If you click on the chart above for a larger version, you'll see links above the chart that will take you to the YoY equivalents for the other indicators, including the Manufacturing and Trade Sales variant the ECRI has previously preferred for its sales data.

The data series I personally find the most concerning as a recession harbinger is Real Personal Income Less Transfer Payments. But as I've pointed out elsewhere, the latest YoY data for this series is skewed by the 2012 year-end tax strategy. The February data, available two weeks from today, will be extremely important.

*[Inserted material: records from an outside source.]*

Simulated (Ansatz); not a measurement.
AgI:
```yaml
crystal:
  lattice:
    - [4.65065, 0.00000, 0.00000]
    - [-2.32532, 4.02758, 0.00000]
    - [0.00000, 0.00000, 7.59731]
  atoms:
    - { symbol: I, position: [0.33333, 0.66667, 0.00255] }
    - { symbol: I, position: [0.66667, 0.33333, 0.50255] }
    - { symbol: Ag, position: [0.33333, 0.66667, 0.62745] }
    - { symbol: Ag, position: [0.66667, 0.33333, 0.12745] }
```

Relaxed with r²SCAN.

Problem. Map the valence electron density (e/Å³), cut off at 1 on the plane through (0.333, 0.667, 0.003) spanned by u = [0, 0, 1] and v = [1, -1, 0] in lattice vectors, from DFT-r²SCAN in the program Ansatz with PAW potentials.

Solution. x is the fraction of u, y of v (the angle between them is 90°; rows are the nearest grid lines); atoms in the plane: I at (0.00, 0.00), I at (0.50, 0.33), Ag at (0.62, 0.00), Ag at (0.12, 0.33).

Ultimately my opinion remains unchanged from last week: The recent ECRI media blitz is best understood as an effort to salvage credibility in hopes that major revisions to the key economic indicators -- notably the July annual revisions to GDP -- will validate their position.

ECRI's Recession Call Was a Bet Against the Fed

Let's briefly review the history of the ECRI recession call. ECRI adamantly denied that the sharp decline of their indicators in 2010 marked the beginning of a recession. But in 2011, when their proprietary indicators were at levels higher than 2010, they made their controversial recession call with stunning confidence bordering on arrogance:

Early last week [September 21, 2011], ECRI notified clients that the U.S. economy is indeed tipping into a new recession. And there's nothing that policy makers can do to head it off....

Here's what ECRI's recession call really says: if you think this is a bad economy, you haven't seen anything yet. And that has profound implications for both Main Street and Wall Street. (source)

Ironically enough, on the same day ECRI forecast a recession, Chairman Bernanke announced a new policy, Operation Twist, which was followed by QE3 in September 2012 and unlimited easing (aka QE4) in December 2012.

Essentially ECRI claim that "there's nothing that policy makers can do to head it [a recession] off" was a bet against the Fed.

For a few months after ECRI's recession call, their proprietary indicators cooperated with their forecast, but that has not been the case since the second half of 2012 -- hence their switch to the traditional Big Four recession indicators. Now that those are less cooperative, ECRI is cherry picking other indicators and switching to year-over-year perspectives when the monthly trend isn't sloping downward.

My Personal View...

The Fiscal Cliff is behind us, but the 2% FICA increase is apparently weighing on consumer sentiment, as the latest Michigan data suggests. The underlying trend in core personal income, if you exclude the tax-planning blip, is showing slight deterioration. On the other hand, today's Industrial Production data looked good, and Real Retail Sales announced this week surprised to the upside. ECRI's preferred metric for sales, the lagging Real Manufacturing and Trade Sales data (updated two weeks ago, data through December), was strong in November and December. Here is a snapshot of ECRI's version of the Big Four Economic Indicators.

Despite my rejection of ECRI's call that a recession began in mid-2012, I do think the US economy remains vulnerable. The greatest endogenous threat is the ongoing impact of the expired 2% FICA tax holiday, disappointing Personal Income and the real impact of sequestration, which has scarcely begun. Previously acknowledged exogenous risks are reemerging in eurozone recessions and the political stalemate in Italy may be copycatted elsewhere in the eurozone periphery.

The Second Estimate for Q4 GDP at 0.1 percent bears watching. Of course, the third Estimate could adjust it higher. But earlier hope that an improved trade balance would boost the Second Estimate didn't pan out.

The Usual Caveat: The recent economic data are subject to revision, so we must view these numbers accordingly.